Waldo listened to these arguments and nodded sagely, and smiled inwardly.
If ever there was a surefire recipe for banking disaster, it was to borrow
short and lend long."
A book reviewer at the New York Times described "Ropespinner" as "a sophisticated
piece of work - the story generates plenty of tension, and it is anchored in
a series of well-documented and well-described settings."
It is a parable of our era and a more timely read now than in 1987. As far
as plausibility goes, it's not too far off the mark.

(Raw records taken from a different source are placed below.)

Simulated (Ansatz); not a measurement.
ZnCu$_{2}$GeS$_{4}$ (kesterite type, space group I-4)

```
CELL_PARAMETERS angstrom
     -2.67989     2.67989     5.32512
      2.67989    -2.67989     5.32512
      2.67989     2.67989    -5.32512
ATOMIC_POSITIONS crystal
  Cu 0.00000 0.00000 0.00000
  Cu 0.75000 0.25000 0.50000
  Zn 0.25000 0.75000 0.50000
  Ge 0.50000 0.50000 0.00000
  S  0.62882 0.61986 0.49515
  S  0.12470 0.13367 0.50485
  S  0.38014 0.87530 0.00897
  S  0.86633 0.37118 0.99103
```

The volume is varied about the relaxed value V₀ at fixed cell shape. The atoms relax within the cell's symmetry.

Innovative banking always seems to go with experiments in currency. It's fascinating
that there are two different views on arbitrary expansion of currency. Orthodoxy
claims that it is an essential tool of policy making but military intelligence
has used it for destructive purposes.
The Brits have been masters of "war by other than gentlemanly means". In order
to destabilize the colonial economy, the British, during the American War of
Independence, invidiously introduced huge amounts of counterfeit colonial currency.
American inflation was sufficient to raise short interest rates to 10,000%.
At other times inordinate amounts of currency were clandestinely introduced
into an enemy's country with hopes of destabilizing their economy and ability
to fund their war effort.
It was done during World War II as well as to Argentina during the Falklands
War in 1982.
In the post-bubble contraction of the early 1980's two Wall Street economists,
nicknamed by the street as "Dr. Death" and "Dr. Doom", were pleading that the
Fed should "open the taps" or something worse would happen.
Obviously the understanding of credit/currency expansion by spooks in intelligence
is vastly different to that of academics and Wall Street economists.
The fictional Waldo, Mallory, and the KGB controller would be pleased with
today's "new" banking practices.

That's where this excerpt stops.